A few weeks ago, X started displaying weird errors during normal use. These range from simple output resets to application crashes due to X BadAlloc responses. In detail, this is what I see happening:
- output blink. Usually the screen goes dark for about a second. When the screen returns, I see either:
- display position getting cancelled (xrandr --pos 0x0) on my left screen
when this happens I can usually get it back to the correct position via the xrandr command line tool, but sometimes that triggers a WM crash
- display rotation getting cancelled (xrandr --rotate normal) on the right screen. When this happens:
- quodlibet (python-gtk app) crashing with BadAlloc (serial 255 error_code 11 request_code 53 minor_code 0). It will keep crashing like this until I restart X
- whatever other app I had running on the right screen has disappeared as well
- window manager (e17) crashing. It can recover succesfully, though
- when I re-enable screen rotation, the display gets completely garbled
I have started seeing this happen with 2.6.35-rc3 (was running 2.6.34-rc6 before that), and with 22.214.171.124 this happens a lot less frequently (from once a day to twice in a week).
From the latest crash, I can give the following info from xsession-errors:
E17 INIT: XINERAMA CHOSEN: , 1080x1920+1280+0
E17 INIT: XINERAMA CHOSEN: , 1280x1024+0+896
(output blinking starts)
E17 INIT: XINERAMA SCREEN: , 1280x1024+0+0
E17 INIT: XINERAMA CHOSEN: , 0x153045764+0+153046580
(e17 crash, try to recover)
E17 INIT: XINERAMA CHOSEN: , 1920x1080+1280+0
E17 INIT: XINERAMA CHOSEN: , 1280x1024+0+0
(rotation lost on , position lost on )
E17 INIT: XINERAMA CHOSEN: , 1080x1920+1280+0
E17 INIT: XINERAMA CHOSEN: , 0x141138580+0+141139396
E17 INIT: XINERAMA CHOSEN: , 1280x1024+0+896
(restoring rotation confuses E17)
###!!! ABORT: X_CreatePixmap: BadAlloc (insufficient resources for operation);
6 requests ago: file nsX11ErrorHandler.cpp, line 182
UNKNOWN [/usr/lib/xulrunner-1.9.2/libxul.so +0x001CA781]

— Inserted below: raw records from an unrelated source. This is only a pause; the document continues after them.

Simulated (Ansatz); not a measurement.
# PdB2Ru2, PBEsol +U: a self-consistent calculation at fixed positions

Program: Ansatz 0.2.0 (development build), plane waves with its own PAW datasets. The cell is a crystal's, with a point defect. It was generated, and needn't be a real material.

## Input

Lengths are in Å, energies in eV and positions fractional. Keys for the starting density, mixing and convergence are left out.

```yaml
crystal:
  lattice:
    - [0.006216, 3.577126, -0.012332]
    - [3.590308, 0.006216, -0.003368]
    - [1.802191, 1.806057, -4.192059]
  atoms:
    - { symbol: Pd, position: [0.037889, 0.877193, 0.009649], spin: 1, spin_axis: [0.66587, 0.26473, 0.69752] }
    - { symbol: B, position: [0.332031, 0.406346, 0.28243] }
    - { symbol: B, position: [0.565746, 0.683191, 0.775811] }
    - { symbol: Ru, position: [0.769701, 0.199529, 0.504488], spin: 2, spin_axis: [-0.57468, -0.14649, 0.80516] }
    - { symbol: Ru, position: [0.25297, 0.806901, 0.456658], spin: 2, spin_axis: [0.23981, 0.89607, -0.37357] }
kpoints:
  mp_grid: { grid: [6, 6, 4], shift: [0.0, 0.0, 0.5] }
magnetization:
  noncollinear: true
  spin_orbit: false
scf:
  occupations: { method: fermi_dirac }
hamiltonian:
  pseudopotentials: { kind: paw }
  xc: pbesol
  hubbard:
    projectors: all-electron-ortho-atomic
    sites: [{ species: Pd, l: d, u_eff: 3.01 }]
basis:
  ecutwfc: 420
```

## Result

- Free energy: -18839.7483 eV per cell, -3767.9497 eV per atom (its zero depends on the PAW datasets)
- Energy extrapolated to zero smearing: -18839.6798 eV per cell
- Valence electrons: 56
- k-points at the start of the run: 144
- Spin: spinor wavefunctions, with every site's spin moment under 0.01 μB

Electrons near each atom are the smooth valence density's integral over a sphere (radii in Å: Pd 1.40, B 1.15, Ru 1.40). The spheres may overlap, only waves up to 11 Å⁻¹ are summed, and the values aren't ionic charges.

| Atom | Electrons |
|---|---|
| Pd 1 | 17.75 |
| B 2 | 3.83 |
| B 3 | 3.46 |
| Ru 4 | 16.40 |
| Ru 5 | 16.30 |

Now, the reason for the E17 crash looks like a use-after-free bug. Question is: who is freeing the Xinerama structures, and why are they freed at all? I never had these problems before, and when using stock 2.6.32 (from Debian) I don't have these problems either, so I'm ruling out hardware failure.
I can see the following lines logged by the kernel (KMS enabled on radeon 9550):
[12045.280155] [drm:radeon_dvi_detect] *ERROR* DVI-I-1: probed a monitor but no|invalid EDID
[13500.386132] [drm:radeon_vga_detect] *ERROR* VGA-1: probed a monitor but no|invalid EDID
[13797.568760] [drm:radeon_dvi_detect] *ERROR* DVI-I-1: probed a monitor but no|invalid EDID
And I believe these are harmless (and reported in #27708). I can see these messages being reported for as long my kernel logs go back. But when the crashes occur, they are followed by these lines:
[35753.097508] i2c i2c-1: sendbytes: NAK bailout.
[35762.752866] i2c i2c-1: sendbytes: NAK bailout.
[35772.912023] i2c i2c-1: readbytes: ack/nak timeout
Which I believe are not so harmless. Or they could be a red herring, I'm not qualified to tell.
Since the same time, I've been seeing a lot of lines logged by g-s-d, like
gdk_pixbuf_format_get_name: assertion `format != NULL' failed
But I do not believe these are relevant.
After a short testing experience with 2.6.36-rc2+, I can state the following:
- problem is worse in .36 - I got three Xrandr resets in the few hours of testing, including one while still in gdm
- it's not X-related. I get output blinks even when working on a text console, and even with the DVI monitor switched off (soft standby)
- every time the text console blinks, there is another [drm:radeon_dvi_detect] message logged to the current console
I have reverted to 126.96.36.199, which works perfectly (and incidentally, does not log any edid messages)
Sounds like it's connector polling related. Does the patch to disable polling in bug 29389 help? Also, please attach your dmesg.
Created attachment 38265 [details] [review]
re-spun patch of #29389
Interesting. Since 29389#c1 also mentions slow-work threads, I must say that I have noticed kslowd001 showing up high in top (with 2.6.35). So far I had attributed that to NFS. Anyway, the patch wouldn't apply cleanly, so I'm attaching a new version (against v2.6.36-rc2-237-gd4348c6). I'm now running the kernel with the patch, but without any additional command-line options.
I'm still seeing EDID messages getting logged, but so far no blink or output reset has occurred. I'll keep running this until the display fails again, then I'll boot with the option. One question though, which is the correct commandline option:
radeon.drm_kms_helper.poll=0 or drm_kms_helper.poll=0?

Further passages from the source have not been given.